Replies are listed 'Best First'.
Re: Refactor huge subroutine
by grep (Monsignor) on Aug 13, 2008 at 04:03 UTC
    A couple of comments:

    Those labels look like a good place to start. sub them out and pass the array.

    Those large, gnarly if/elsif clauses would be my next step. Create a descriptively named sub like has_many_valid_lodgements, move the logic there and return true or false. This also has the advantage of self-documenting your code. No one will be able to quickly discern what

    scalar(@all_lodgements) > 2 && ($total_all_lodged == $total_qcs_docs)

    Look for copy-and-paste code like the Date_Cmp's. Get rid of them. Make 1 sub and name it well.

    Other Notes:

    • Think about writing tests, even with the code as it stands. The tests for this will have to be high level but you'll know if you break something (or even find a bug). As you refactor add smaller tests for the smaller components. It not only will keep you from breaking things, it helps you think about refactoring. Refactored code is generally easily tested.
    • Think about self documenting the code. You seem to use decent variable names continue that with the refactored subs. Think about leaving your code to someone else, and if they'll like you in the end :)
    One dead unjugged rabbit fish later...
Re: Refactor huge subroutine
by GrandFather (Saint) on Aug 13, 2008 at 04:51 UTC

    Here's a start. Note that "global" stuff is added to a rptGlobal hash in $self to save passing around a bunch of stuff explicitly. A couple of large chunks of code have been refactored into subs. Early exits allow nested if/elsif structures to be flattened.

    Untested of course with no guarantee against introduced bugs. You do have a comprehensive test suite right?

    A little additional commenting in each of the top level if blocks in rptGenConsolidated would be nice.

    Perl reduces RSI - it saves typing
Re: Refactor huge subroutine
by kyle (Abbot) on Aug 13, 2008 at 04:15 UTC

    Some <readmore> tags would be good for that big block of code.

    I haven't looked too deeply at what this is doing, but one strategy I've heard of for this kind of situation is to turn it into an object (maybe several). You make the long-lived variables into attributes to save yourself from passing them in and out everywhere. Then you can start cutting things up into smaller and smaller routines.

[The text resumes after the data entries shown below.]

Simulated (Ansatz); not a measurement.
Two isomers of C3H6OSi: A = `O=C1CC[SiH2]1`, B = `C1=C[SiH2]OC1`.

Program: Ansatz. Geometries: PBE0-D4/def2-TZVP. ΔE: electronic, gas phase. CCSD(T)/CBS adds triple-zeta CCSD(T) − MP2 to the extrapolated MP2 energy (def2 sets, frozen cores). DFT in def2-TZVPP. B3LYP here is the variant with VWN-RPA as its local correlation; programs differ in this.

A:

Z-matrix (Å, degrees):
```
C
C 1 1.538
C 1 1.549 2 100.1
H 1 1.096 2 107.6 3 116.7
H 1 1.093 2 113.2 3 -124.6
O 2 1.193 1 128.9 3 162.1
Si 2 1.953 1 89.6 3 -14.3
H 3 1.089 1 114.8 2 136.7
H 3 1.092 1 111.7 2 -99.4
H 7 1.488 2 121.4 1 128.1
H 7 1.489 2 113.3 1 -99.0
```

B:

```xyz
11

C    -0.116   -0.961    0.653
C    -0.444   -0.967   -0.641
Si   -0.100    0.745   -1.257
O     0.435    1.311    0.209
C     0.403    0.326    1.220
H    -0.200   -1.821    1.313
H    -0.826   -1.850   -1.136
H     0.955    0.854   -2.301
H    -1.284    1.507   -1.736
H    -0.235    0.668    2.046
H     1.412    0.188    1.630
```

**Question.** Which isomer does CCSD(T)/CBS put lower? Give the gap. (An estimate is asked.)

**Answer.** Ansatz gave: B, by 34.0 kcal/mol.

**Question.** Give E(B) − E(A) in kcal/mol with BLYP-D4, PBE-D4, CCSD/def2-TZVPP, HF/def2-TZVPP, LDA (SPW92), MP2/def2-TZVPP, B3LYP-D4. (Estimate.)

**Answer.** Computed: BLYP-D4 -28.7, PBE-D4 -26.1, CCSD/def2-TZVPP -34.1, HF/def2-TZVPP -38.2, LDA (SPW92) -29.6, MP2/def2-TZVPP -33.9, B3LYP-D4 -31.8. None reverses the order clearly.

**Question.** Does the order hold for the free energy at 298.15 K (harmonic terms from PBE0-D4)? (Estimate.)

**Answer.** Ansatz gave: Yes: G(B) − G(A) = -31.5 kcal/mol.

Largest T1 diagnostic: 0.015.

    I think all of grep's suggestions are good, but I especially want to second the write tests first suggestion. Ideally, you'd have tests that Devel::Cover says exercises most of what's there.

    Good luck.

Re: Refactor huge subroutine
by apl (Monsignor) on Aug 13, 2008 at 11:06 UTC
    Duplicated (non-trivial) code should be extracted into subroutines. For example:
    Date_Cmp( _dateformat($_->get('hb_Local_date_lodged')), _dateformat($self->{date_str}) )
    could become a function.

    As a matter of personal taste, I'd turn

    exists $check{$_->qcs_job_name} {$lodgement->{reference}} {$_->qcs_sequence_no}) && ($check{$_->qcs_job_name} {$lodgement->{reference}} {$_->qcs_sequence_no}) && ($client_job_spoil ->hb_Local_spoils == 0);
    into a function. When I encounter a "next if", I don't want to dwell on the logic of the test, but to simply note that a test exists.

    Finally (and again, this is all just personal taste), consider changing

    $total_lodged = $_->qcs_document_count() - $client_job_spoil ->hb_Local_spoils;
    $total_lodged = $_->qcs_document_count() - $client_job_spoil->hb_Loc +al_spoils;
    It takes fewer lines and (if you align equal signs and operations) should be just as readable, if not more.
Re: Refactor huge subroutine
by Herkum (Parson) on Aug 13, 2008 at 14:50 UTC
    1. Move code in nested for/while loops into their own subroutine.
    2. Move the giant if/elsif conditions into their own subroutine and refactor till it makes sense.
    3. Making this into an object would simplify refactoring(for the if/elsif checks) because you can make a subroutine to do the conditional check that is more descriptive than 3 or 4 lines of if $blah == 2 and $blah2 < 2 and etc...
    4. If you have a subroutine that is longer than the size of your screen (80 rows or so) it is too long.
    5. If you have lines of code that are stretching over 80 lines in length then try another way to write the code. There is nothing worse than missing something because it goes off the screen.
Re: Refactor huge subroutine
by est (Acolyte) on Aug 14, 2008 at 05:29 UTC

    Thanks for commenting. I do have test suites in place, so it'll ensure not to break thing during refactoring.

    I'll try to put all the suggestion here to my code, however the thing that still scary me is that log if-elsif-else block. I've considered moving that into subroutines, but have no idea with the implementation.